8.) You've recently rebranded Creative Salem with a great new logo and overhaul. In this line of work, the one constant will undoubtedly be "change". What are the main differences you've seen in your ever evolving brand and business plan?
Number one. We are finally in place that for the most part... If you have an idea and the passion for getting it done… we can facilitate and support it. That has opened up soon much! And it is only getting stronger.
The difference is the growing truth that “change” will always be a part of it. This has been and will continue to be a very malleable and organic organization which has its ups and downs, but this industry changes every day, and the needs of the individuals are so varied and inconsistent we need to grow and change and shift with the times.
The toughest part of all this has been growing so quickly in every way but financially. Tt has been a little bit of a mind f$©k but I keep a team around me that is great at grounding and steering when things shift drastically or a tough decision need to be made. The hardest for me… is the word NO needs to be added to the vocabulary more and more. It has taken two years but it is evident that making money to support the organization is way more important than I had hoped it would be.

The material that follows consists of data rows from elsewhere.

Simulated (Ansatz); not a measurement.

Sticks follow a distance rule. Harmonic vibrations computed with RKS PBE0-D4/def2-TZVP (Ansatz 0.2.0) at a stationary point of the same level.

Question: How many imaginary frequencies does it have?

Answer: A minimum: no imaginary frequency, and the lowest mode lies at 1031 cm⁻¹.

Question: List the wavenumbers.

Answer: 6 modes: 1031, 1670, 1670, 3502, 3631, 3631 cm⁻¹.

That being said, we have changed the tides and can not be hypocritical. We push every day to make sure creatives are getting compensated with more than exposure. We live by that, and it is not easy. It is wonderful seeing things like the Salem Arts Festival (we are on the committee) now paying every single artist that performs, and taking marginally less than most galleries for their portion. Having Creative Salem supporting the festival has opened up some wonderful sponsorships from local businesses that allows us to not only pay the artists, but also keep the festival free! WIN WIN WIN
9.) With such diversity not only in Salem but the greater arts community north of Boston, have you been tempted to expand beyond Salem? Is that a realistic idea or y'know....if it's not broken don't try to fix it?
YES! All sorts of yes. And we have been approached by multiple cities about doing just that. Our model is so unique and effective that people want to know how they can have a Creative (fill in the blank) in there community. The biggest challenge is funding. But a close second to that is politics and misunderstanding. Because we work from the ground up and get the trust and respect of the creatives first, what we do can feel like a threat to some organizations. But we are not a threat. And if an organization does similar to what they think we do… we do something else! I only know of a handful of sites in the whole state that don’t need something like we offer.
10.) Over the years has there been a specific partnership or annual event that has become your favorite? Which one is your baby, and means the most to you? Sorry, you have to pick a favorite….
Coverage wise. I would say it’s a toss up between Salem Arts Festival, and Salem Jazz and Soul Festival. As far as a partnership I adore our Salem Main Streets program and manager and we work on a TON of initiatives together which definitely makes what we do easier. As far as our “baby” any event that we totally stamp as ours really. We don’t do a lot of our own top to bottom but when we do we go all out. In the past year or so. The 3X5 pop-up gallery event, the Labyrinth inspired masquerade ball would probably in the top two!
11.) John, while your name is commonly associated with being the head honcho over at Creative Salem HQ, we would be remiss if we didn't take a moment to point out the incredible staff you have worked with over the years. Let's just call this the shameless shoutout section of the interview! Roll call! Who also has shaped Creative Salem over the years and helped to make it what it is today?
I always call us we. Cause it needs to be a WE…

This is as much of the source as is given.